Sundays
Wanted: a burly intellectual with a keen sense of humor who likes to read on Sunday mornings. Apply within.
I slept in this morning. A hour or so before I woke up, I dreamed about the morning. It was cool. It was a bright, sun-filled morning with birds singing, flowers in bloom. I imagined myself getting up and taking a five-mile walk around Lake Merritt, stopping at a small cottage to admire an incredible hill of irises and to chat with the two handsome men who live there. Back home, the coffee's made, fresh orange juice is on the table, and the Sunday morning paper. There was another character in my dream. He never had a face or a voice, just a presence, and it felt good.
I woke up to a gray morning that wasn't inviting. My back hurt from house cleaning on Saturday, so I didn't feel like a walk. My head hurt from my sinuses stuffing up during the night. I had to make the coffee myself, and there was no orange juice. No Sunday paper either. That presence? Probably that damn cat snuggling up under my arm early in the morning. Sigh. Make it an exasperated sigh.
My mother is due tomorrow for a short visit. She's 77 and in good health. Hell she's still working fulltime. She says she's going to continue working until she gets her social security payment up to $1,000 a month. She started late in that department. Her husband of 20 years divorced her when just before she turned 62. Having been a housewife most of the previous years, she wasn't well prepared for retirement alone. She chose to be contentious and petty in divorcing her husband, and between the two of them, they let the legal cost of the divorce consume about half of what the communal estate was worth. I told my mother she was paying a hefty "stupid tax." However, she didn't ask quarter and she didn't give quarter. The son of a bitch wronged her, and sons of bitches need to pay when they wrong a lady. And ladies have to pay when they spend their retirement money making those sons of bitches pay. So she works full time. She's a tax preparer for the leading name company of that industry.
We have not always been close. One of the characters in YaYa Sisterhood says that all Southern women model themselves after one of the women in Gone with the Wind. I sure as hell understood that. My mother was Scarlett O'Fucking Hara herself. This is my mother the year before I was born.
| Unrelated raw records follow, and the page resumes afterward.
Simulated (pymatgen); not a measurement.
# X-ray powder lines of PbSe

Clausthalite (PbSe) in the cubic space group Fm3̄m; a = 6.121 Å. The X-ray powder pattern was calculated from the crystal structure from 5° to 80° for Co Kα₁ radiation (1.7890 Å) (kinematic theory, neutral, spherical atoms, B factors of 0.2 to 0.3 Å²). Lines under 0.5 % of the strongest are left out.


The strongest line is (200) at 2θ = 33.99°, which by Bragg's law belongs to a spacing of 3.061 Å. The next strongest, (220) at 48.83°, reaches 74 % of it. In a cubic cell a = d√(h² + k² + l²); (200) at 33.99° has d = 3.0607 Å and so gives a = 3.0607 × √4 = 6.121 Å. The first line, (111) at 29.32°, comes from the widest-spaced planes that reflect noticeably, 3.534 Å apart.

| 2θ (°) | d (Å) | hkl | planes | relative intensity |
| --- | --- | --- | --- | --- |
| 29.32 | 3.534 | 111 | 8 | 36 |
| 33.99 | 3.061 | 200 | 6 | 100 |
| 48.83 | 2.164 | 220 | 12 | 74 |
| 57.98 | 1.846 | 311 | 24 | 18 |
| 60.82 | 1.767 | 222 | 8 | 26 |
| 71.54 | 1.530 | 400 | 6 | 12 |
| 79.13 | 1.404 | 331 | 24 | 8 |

Dorothy Ruth Droddy English
My siblings and I were always supporting characters in her play, never the other way around. She was married 4 times, had 2 significant affairs, and one significant other that was with her for over five years in her late sixties. My mother comes from a line of such women that stretches back into the late 1700s. My mother is a Redbone woman, although she considers the word vulgar and demeaning. She was a beautiful woman, and she used her beauty as a tool with which she manipulated men. She retired from men around the age of 70. Frankly, none of her children believed her at the time, but she didn't say it for our benefit, she was just announcing a new phase.
I have not always given Dorothy high grades as a mother, but all four of her kids turned out pretty good. What other criteria does one use to judge a parent? We weren't always happy, but we were always fed and clothed. We weren't given a silver spoon, but we were taught that if we were going to have a silver spoon, we'd have to work hard for it ourselves, no one was going to give it to you. I resented her several times as a child, and I was only with her parttime. She shared my upbringing with her mother.
The most generous thing my mother ever did for me and my two sisters was to bring us to California in 1963. She had been married to the World's Greatest Asshole for about 10 years at this time. He had recently returned from Saudi Arabia and had taken a job in California. By now she despised him almost as much as I did, so when asked why was she going back to him, she calmly answered that women did better in divorce in California than they did in Texas. A year later she divorced him.
Then she tricked me into returning to my grandmother's in Texas to finish high school. I figured out that I was tricked and barely spoke to my mother for the next ten years. Jane Kazmarek who plays Malcolm's mother in Malcolm in the Middle says to Malcolm in one episode that she doesn't worry about him because she knows he's going to do alright. That was my mother's attitude towards me. She was right, but I think it was a lucky guess. So when I was finishing high school in Texas so I could afford to go the University of Texas as a state resident, she was in California with my two sisters, a good job, her looks, and a red Impala super sport with a white leather interior. She always had a certain style. I was real mad during those ten years I was mad at her.
I'm old enough now to appreciate my mother as a character. She was and continues to be the star of her own life. She and I are now close friends. I have no fan more loyal, nor friend more dependable. She is still the star, though, and retains the ability to relegate others to a supporting role. Last year I had a dinner party for her, and I was recounting a childhood memory, my mother corrects me in front of my guests and says, "That never happened." If it happened when she was off stage, to her it never happened.
Since 65, she has been around the world, missing only Africa and India. She loves New York and has been there twice, once alone. Five years ago, she went to China with a cultural exchange group. She went to Paris and Normandy with me. In Paris, she got to go on stage at the Folies Bergere and jitterbug to the music of World War II. Another year, we did a pilgrimage with one of her granddaughters to Ireland where she imagines her family is from.
She fell and broke her hip last year. That scared the bejeezus out of us. She's had a full recovery, but no longer do we have the luxury of thinking her invincible. Now when she takes off in her car to see my sisters 500 miles away, I worry a little bit more than I might have before last year. She has not turned over the job of worrying about her to me yet. I hope it doesn't become mine by default anytime soon, either.
Oh, and she despises Bush and Republicans everywhere. Say hi, Dorothy.